Let’s start by looking at a passage quoted in the book (The Pig That Wants to Be Eaten), drawn from Plato’s Euthyphro, a dialogue between God and a philosopher.

God said to the philosopher: “I am God, I am divine, I am the source of all that is good. So why do those worldly philosophers pay me no heed?”

The philosopher said to God, “Before I answer you, I must ask you a few questions first. You command us to do good things. But is it good because you command it, or do you command it because it is good?” (What an impressive philosopher)

“Well,” said God, “it is good because I have told you to do it.” (This is what God originally meant)

“Honorable God, that is clearly the wrong answer! If something is good merely because you say so, then if you wished it, torturing infants could also be good. But that would be even more absurd, wouldn’t it?”

“Of course,” God replied. “This was a test for you, and you have satisfied me well. So what is the other option?” (The clever God hastily changed his tone)

“You choose good things because they are good. But this clearly means that good does not depend on you. So we have no need to study God in order to learn what is good.”

“Even so,” God said, somewhat embarrassed, “you must admit that I have already set quite a number of examples on this matter…”

From this dialogue, we can see that God, swept along by the philosopher’s reasoning, hastily changed his tune and ultimately found himself in an awkward position. Of course, the philosopher here weakens God’s intelligence somewhat, but there’s one point within theism that we cannot deny (even as atheists): humanity’s understanding of goodness can exist independently of God or any other deity (or anything resembling one).

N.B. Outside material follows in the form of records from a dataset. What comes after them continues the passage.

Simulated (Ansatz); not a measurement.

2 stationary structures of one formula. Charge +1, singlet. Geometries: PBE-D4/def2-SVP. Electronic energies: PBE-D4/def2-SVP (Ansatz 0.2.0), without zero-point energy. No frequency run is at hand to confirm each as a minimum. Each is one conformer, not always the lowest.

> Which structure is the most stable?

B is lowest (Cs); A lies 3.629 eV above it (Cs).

This reminds me of a story from when I first learned to roller skate as a child. At first I simply couldn’t skate very fast. A classmate who was very good at it played a joke on me — he touched my skates with his hand and said that now, under the touch of his divine hand, my skates had become “magic skates,” and that if I just kept skating in them for a while, I’d become fast. So I skated and skated, day after day, until one day the wheels had worn down to nearly half their size — and to my amazement, I discovered I could skate just as fast as he could.

Looking back on it now, the reason I could skate fast clearly wasn’t because he’d actually turned my skates into magic skates, but because of all my practice.

The lesson from roller skating applies just as well to analyzing the concept of “God.” Some people feel that the “goodness” God speaks of, or simply the guidance religion offers, is good, and so they convert, bow piously, and ultimately go on to do good deeds and accumulate virtue. In this, the role God plays is much like my “magic skates” — serving as a kind of suggestive prompt, inspiring people to act. Some people have grasped this key point and gone on to exploit this psychological effect by loudly proclaiming its miraculous effects — the elixirs and magic pills of ancient China are exactly this kind of thing. Surely the alchemists themselves knew it was they, as mere “people,” who had concocted these things?

But before criticizing any of this, it seems we’ve gotten something mixed up. In other words, we seem to have conflated two entirely distinct concepts — God and goodness. To put it another way, God finds himself in a rather awkward position: if he represents “goodness,” then we wouldn’t need the word “goodness” at all; and if he merely guides us toward goodness, then clearly we must already have known what goodness was before him — so what use would he be?

Think about our own organs for a moment. Our limbs are good — they let us move freely; our genitals are good — they give us pleasure and allow us to reproduce; our intestines, all the way down to the anus, are good — they help us absorb nutrients and expel waste. Following the theistic logic of the dialogue above, then, limbs, genitals, intestines, and anus are all good, and ought to stand on equal footing with God. But that’s clearly not how things actually work — hardly anyone treats the intestines or the anus as “good,” or worships them the way they worship God (though genital worship certainly does exist). Not only that, but things like feces have become taboo. Christians once made a great fuss over whether God had intestines at all, and in the second century, a certain church father went so far as to declare that Christ “only ate and drank, but never excreted.”

It seems, then, that we’re actually quite clear-headed after all, capable of distinguishing good from evil. In truth, the problem still lies within the person. There’s a saying that the moment you resolve to do evil, you become a devil — I suspect the same holds true for doing good.